More than 2,400 wildfires have burnt more than 4.7 million hectares of land in Canada so far this season. This has blanketed much of the country (and parts of the United States) in smoke. Many people, including Prime Minister Justin Trudeau, laid the blame for this particularly dour spring on the shoulders of climate change.
It’s largely believed that climate change is playing a role in the wildfires this year. However, it’s also important to understand how it’s interacting with the other factors at play, and to bear in mind what is known about how climate change could be affecting those other factors.
It’s still really smoky. How much can I blame climate change?
It’s not 100 per cent correct to say that everything Canada is experiencing this year is due to climate change, rather that climate change is setting the stage for this particularly difficult fire season.

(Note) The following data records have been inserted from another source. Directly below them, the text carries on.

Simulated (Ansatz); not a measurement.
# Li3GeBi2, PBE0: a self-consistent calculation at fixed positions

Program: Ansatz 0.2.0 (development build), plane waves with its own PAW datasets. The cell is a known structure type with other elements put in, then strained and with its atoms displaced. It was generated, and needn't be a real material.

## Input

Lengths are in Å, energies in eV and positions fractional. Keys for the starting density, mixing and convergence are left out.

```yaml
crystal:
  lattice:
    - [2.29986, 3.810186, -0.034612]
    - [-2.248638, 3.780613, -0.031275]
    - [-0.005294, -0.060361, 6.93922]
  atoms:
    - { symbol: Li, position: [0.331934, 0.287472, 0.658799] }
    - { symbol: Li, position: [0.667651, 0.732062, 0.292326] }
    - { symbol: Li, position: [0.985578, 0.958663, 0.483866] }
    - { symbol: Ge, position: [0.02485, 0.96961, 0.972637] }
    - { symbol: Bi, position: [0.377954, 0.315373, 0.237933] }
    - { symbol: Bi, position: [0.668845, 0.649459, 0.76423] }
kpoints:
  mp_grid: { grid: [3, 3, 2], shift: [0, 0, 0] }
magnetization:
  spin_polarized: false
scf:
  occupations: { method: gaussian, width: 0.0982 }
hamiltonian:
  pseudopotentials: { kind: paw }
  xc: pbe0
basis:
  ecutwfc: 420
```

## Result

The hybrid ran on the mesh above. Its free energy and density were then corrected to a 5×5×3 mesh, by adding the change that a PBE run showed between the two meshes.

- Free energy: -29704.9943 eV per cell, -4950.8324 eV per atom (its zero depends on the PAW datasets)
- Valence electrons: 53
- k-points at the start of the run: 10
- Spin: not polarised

In a video interview, Chris Scott, chief meteorologist with The Weather Network, said that one factor is the jet stream, a stream of fast moving air in the atmosphere that drives many weather systems in the country. Climate change could impact jet streams by weakening and ultimately warping them, though it’s not confirmed.
This year, over Canada the jet stream has been particularly weak, meaning that the country isn’t seeing “big, vigorous storms,” that would otherwise help douse the flames,” he told Chris Murphy, a Weather Network meteorologist, in the video.
“The jet stream is the great director in the weather drama we see on a daily basis. It’s probably the weirdest jet stream I’ve seen in Canada, late May into June.”
They’re both meteorologists named Chris?
NASA Earth Observatory satellite imagery of wildfire smoke from Canada blanketing parts of the east coast. (NASA)
OK, so, basically, climate change + X = bad news?
Another factor is that the world has cycled away from a cooler La Niña climate pattern towards a much warmer El Niño. Hotter temperatures can lead to more dried out plant matter which can, in turn, lead to more fuel for fires. The verdict is out on whether or not climate change is impacting this cycle.
Some things are easier to attribute to climate change. For example, in Alberta, climate change is poised to make the province drier and hotter. This means there’s more dead plant matter to act as fuel, potentially causing more wildfires. While many of the wildfires across the country are human-caused, climate change may also increase the severity of storms, meaning there could be more lightning to start fires.
A satellite captures wildfire smoke on May 16, 2023. (NASA EarthData)
On the opposite side of the country in Nova Scotia, this year looked pretty similar to Alberta in terms of factors leading to the wildfires. However, there were other things at play as well. For instance, Hurricane Fiona killed a lot of trees, meaning more flammable deadwood. While hurricanes happen naturally, climate change could be increasing the severity of storms, like Fiona, in Atlantic Canada.
So it’s not that climate change is directly causing these events, rather some of its impacts are setting the stage for these events to be more severe.
I’d like a metaphor. Can you give me a metaphor?
With climate change, it’s not that every single type of weather experienced in Canada gets worse. But certain types of weather end up being favoured, according to Scott. He compares it to rolling a set of dice.
“So you’re thinking about rolling dice. It’s not even anymore. You start to look at the sides of a die, and one is fire and one is coldsnap, well, fire becomes more likely to come up,” he said.
This doesn’t mean the whole country is going to ignite, but when Canada’s boreal forest warms up “you set the conditions” for these wildfires. This is likely going to continue into the future, he said, adding, “If I was investing in a long-term stock, and smoke was a stock, I’d be buying smoke.”
That’s two metaphors. But, anyway, how are humans to blame for this?
Human activities such as burning fossil fuels emit greenhouse gases, which warm the earth’s atmosphere, in turn warming the earth and throwing a bunch of natural processes out of whack. One recent paper actually posits that “the big 88,” a group of 88 large emitters across the globe, are responsible for nearly 40 per cent of the land burnt in western North America’s wildfires between 1986 and 2021.
There are other factors at play as well. For instance, Canada’s forests store a great deal of carbon. When wildfires hit they can also get worse at sequestering it if, for example, multiple fires hit the same space year over year, killing young trees before they can put out seeds, or by killing all the seeds in the ground. Particularly bad fires can even strip all the organic matter out of the soil, making it a hostile place for forests to regrow.
Smoke from British Columbia's 2021 wildfire season seen in the Okanagan. (Supplied by Ryan Van Veen)
And this is bad for us?
Well, yeah. For people who enjoy summer, this level of heat and smoke is not ideal. It makes doing things like going for a bike ride or a hike much harder. For kids, it could mean less time outdoors, hanging out with friends or learning about the natural world during their summer break.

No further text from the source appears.